Google describes AI-driven masterplan to tackle sustainability through climate action
The demands of the modern economy, cities and industries have placed a considerable burden on the Earth, so sustainability and eco-friendliness have become key considerations by governments and organizations alike.
Google LLC is implementing modern technologies, such as artificial intelligence and machine learning, in its bid to eventually reach a 24/7 carbon-free state, as well as to help other companies do the same.
“We started with the question of how can we best make use of the energy that we have,” said Jen Bennett (pictured), technical director, Office of the CTO, Google Cloud at Google LLC. “Then we applied machine learning in our data centers to optimize the energy utilization so that we could optimize how we used energy in the first place. Of course, the most renewable energy is the energy you don’t use.”
Bennett spoke with David Nicholson, host of theCUBE, SiliconANGLE Media’s livestreaming studio, for a digital CUBE Conversation. They discussed Google’s new announcements focused on helping the world tackle climate change from a renewable energy generation/usage standpoint.
Shifting the paradigm
Google was the first major company to reach carbon neutrality, hitting the milestone in 2007, according to Bennett. Since then, the company has invested considerable resources into directive climate action — for its own operations and as part of solutions aimed toward helping other companies better manage their renewable energy usage.
“One of the big announcements that we made as part of our suite of sustainability offerings is called Carbon Footprint,” Bennett said. “And it’s really providing that information to customers that use our cloud technology to give them a sense of where, how carbon-friendly, the energy that they’re using is. Of course, we are carbon-neutral and so, effectively, the neutrality is zero.”

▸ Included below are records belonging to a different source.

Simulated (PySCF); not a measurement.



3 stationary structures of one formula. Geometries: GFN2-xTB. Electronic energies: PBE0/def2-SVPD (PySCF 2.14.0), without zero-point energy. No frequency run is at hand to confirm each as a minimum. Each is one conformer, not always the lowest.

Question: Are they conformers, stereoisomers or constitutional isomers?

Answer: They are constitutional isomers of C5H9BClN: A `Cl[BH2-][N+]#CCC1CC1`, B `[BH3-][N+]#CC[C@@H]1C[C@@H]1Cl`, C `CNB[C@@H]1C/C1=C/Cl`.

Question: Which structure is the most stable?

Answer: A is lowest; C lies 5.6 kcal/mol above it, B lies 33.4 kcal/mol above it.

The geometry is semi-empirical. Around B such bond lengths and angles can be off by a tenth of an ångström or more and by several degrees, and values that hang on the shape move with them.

The tool can also point organizations toward locations with strong clean energy supplies, ensure their digital infrastructure is running as efficiently as possible, and give an accurate estimate of emissions (where applicable). Companies like Twitter Inc. and Salesforce.com Inc. are already leveraging the tool and reaping the benefits, according to Bennett.
In addition, the company is also bringing the Google Earth Engine to Google Cloud. This move will allow customers to keep track of the impacts of their business on the environment, or vice-versa, in real time, according to Bennett.